Europe’s little wine-growing powerhouse
Bulgaria is a Fast-Growing Travel Destination
Bulgaria is a country with thousands of years of history and a cultural heritage that embraces ancient civilizations. Visitors will find much to interest them in the country’s history, culture, ethnography, religion, architecture and the arts. Unique archaeological sites abound throughout the country – ancient settlement mounds from the Neolithic age, Thracian sanctuaries and tombs, remains of Roman cities, Byzantine and Medieval fortresses, architectural reserves, ethnographic complexes, churches and monasteries, Tekkes (mosques), among many others.
Bulgaria is located on the Balkan Peninsula in southeastern Europe. It is bordered by the Black Sea on the east, Turkey and Greece on the south, Macedonia and Serbia on the west, and Romania on the north.

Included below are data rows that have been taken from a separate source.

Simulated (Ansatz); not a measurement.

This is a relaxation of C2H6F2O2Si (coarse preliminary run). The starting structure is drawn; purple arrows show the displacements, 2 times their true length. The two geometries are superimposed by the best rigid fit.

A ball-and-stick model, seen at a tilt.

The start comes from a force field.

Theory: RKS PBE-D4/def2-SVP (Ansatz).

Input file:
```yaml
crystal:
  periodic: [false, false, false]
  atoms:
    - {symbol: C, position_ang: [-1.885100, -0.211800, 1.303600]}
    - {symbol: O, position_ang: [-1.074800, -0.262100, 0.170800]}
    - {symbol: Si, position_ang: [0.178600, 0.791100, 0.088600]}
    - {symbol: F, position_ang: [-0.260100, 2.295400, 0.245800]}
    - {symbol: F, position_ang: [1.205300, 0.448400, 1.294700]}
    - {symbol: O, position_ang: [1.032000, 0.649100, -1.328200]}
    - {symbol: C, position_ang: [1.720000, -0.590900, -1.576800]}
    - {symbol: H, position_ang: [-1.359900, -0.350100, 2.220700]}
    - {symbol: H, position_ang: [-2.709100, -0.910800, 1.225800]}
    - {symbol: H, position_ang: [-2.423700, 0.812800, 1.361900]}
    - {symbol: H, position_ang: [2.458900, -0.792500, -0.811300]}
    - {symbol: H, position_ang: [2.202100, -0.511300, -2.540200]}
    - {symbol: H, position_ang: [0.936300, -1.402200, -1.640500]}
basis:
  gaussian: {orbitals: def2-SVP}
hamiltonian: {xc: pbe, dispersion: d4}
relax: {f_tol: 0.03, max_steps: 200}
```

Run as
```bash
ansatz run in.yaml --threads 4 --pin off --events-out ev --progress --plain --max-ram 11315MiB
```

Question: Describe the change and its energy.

Although a small country today, Bulgaria was once the dominant power in the Balkans. In the Middle Ages it competed with the Byzantine Empire and greatly influenced the cultural life of the region, until conquered by the Ottoman Turks in the late 14th century. The modern nation of Bulgaria was established in 1878. From 1947 until 1989 it was under dictatorial Communist rule.
Bulgaria joined NATO in 2004 and became a full EU member in 2007. Geography—note: strategic location near Turkish Straits; controls key land routes from Europe to Middle East and Asia.
Land and Resources
Bulgaria is divided into four major geographic regions. The most northerly is the plateau of the Danube, which rises from the shore of the Danube River to the foothills of the east. Its climate is continental, with hot summers and cold winters. The Balkan Mountains (or “Old Mountains” to the Bulgarians) are the second region. They are highest in the western part of the country and gradually diminish as they extend across the country to the Black Sea. These mountains serve to block the cold winds blowing from the plains of Russia, and the region to the south, the valley drained by the Maritsa River, enjoys a Mediterranean climate, with mild, rainy winters and warm, dry summers. Finally, south of the Maritsa River valley are the Rhodope Mountains, highest in the Balkan Peninsula, which form the border between Bulgaria and Greece.
Danube River Plains and Thracian Valley are important agricultural regions. The former produces wheat, corn, sugar, beets, and sunflowers. Thracian Valley grows tobacco and contains the famous Valley of Roses, devoted to the production of attar of roses, a vital ingredient in the making of perfume.
The most important natural resources that Bulgaria possesses are the fertility of its land, which is the basis of the country’s agricultural economy, and the beauty of its landscape, which has allowed an important tourist industry to develop, particularly along the Black Sea coast and in the mountains.
About half of Bulgaria’s land area is suitable for agriculture. The country’s chief crops are wheat, corn, other grains, sugar beets, sunflower seeds, roses, fruits and vegetables, and tobacco. Bulgarian fruits and vegetables are exported to many countries in Europe, and much of what is called “Turkish” tobacco actually comes from southern Bulgaria. Bulgarian wines have become popular in many countries in the world.